Function quantile throws a numeric overflow error in a large table

Database

Function quantile throws a numeric overflow error in a large table

I have a large table and it holds about 33 billion records. I need to run simple quantile function but it failed with a numeric overflow error.

SELECT acct_id, QUANTILE (10, ACCT_ID) AS decile  FROM MY_TABLE 

I understand the default data type of Teradata is integer. In my case, I will need a BIGINT to work with my table. I know how to make a CAST for other functions like COUNT or SUM.  But don't know how to do a CAST for QUANTILE function. Any suggestions are appreciated.

3 REPLIES
Teradata Employee

Re: Function quantile throws a numeric overflow error in a large table

QUANTILE is deprecated; Teradata recommends you use  standard SQL instead:

(RANK() OVER (ORDER BY ACCT_ID) -1)*10/COUNT(*) OVER() as decile

But that doesn't solve your issue. Like QUANTILE, RANK is internally limited to INTEGER. You could potentially implement your own window aggregate UDF, or you can do it in two OLAP stages using functions such as SUM that permit larger values:

SELECT acct_id,

(SUM(CAST(CASE WHEN acct_id = prev_acct_id THEN 0 ELSE 1 END AS BIGINT))
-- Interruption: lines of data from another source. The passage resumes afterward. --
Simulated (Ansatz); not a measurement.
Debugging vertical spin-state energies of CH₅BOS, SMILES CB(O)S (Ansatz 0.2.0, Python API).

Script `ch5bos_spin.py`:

OVER (ORDER BY acct_id, prev_acct_id ROWS UNBOUNDED PRECEDING) /* computes Dense_Rank */

-1) * 10 / SUM(CAST(1 as BIGINT)) OVER () as decile

FROM (

SELECT acct_id,

MIN(acct_id) OVER (ORDER BY acct_id ROWS BETWEEN 1 PRECEDING AND 1 PRECEDING) as prev_acct_id

from MY_TABLE

) as dt;

Junior Contributor

Re: Function quantile throws a numeric overflow error in a large table

Check if you can avoid two OLAP-steps, SUM(CAST(1 AS BIGINT)) OVER (...) might be ok (if the data is not unique rows with the same value might be assigned to two quantiles)

Btw, TD15.10 finally fixes this, CASTing to BIGINT actually works.

And there's a COUNT MODE in dbscontrol to switch to either NUMBER or BIGINT globally.

Re: Function quantile throws a numeric overflow error in a large table

Thank you Fred and Dnoeth. I tried the OLAP option, but it takes too long. I worked with my busessiness user and reduced the amount of data we are pulling. That works for now.

For Dnoeth's suggestion, I will pass it on to our Teradata team.

Thank you all again.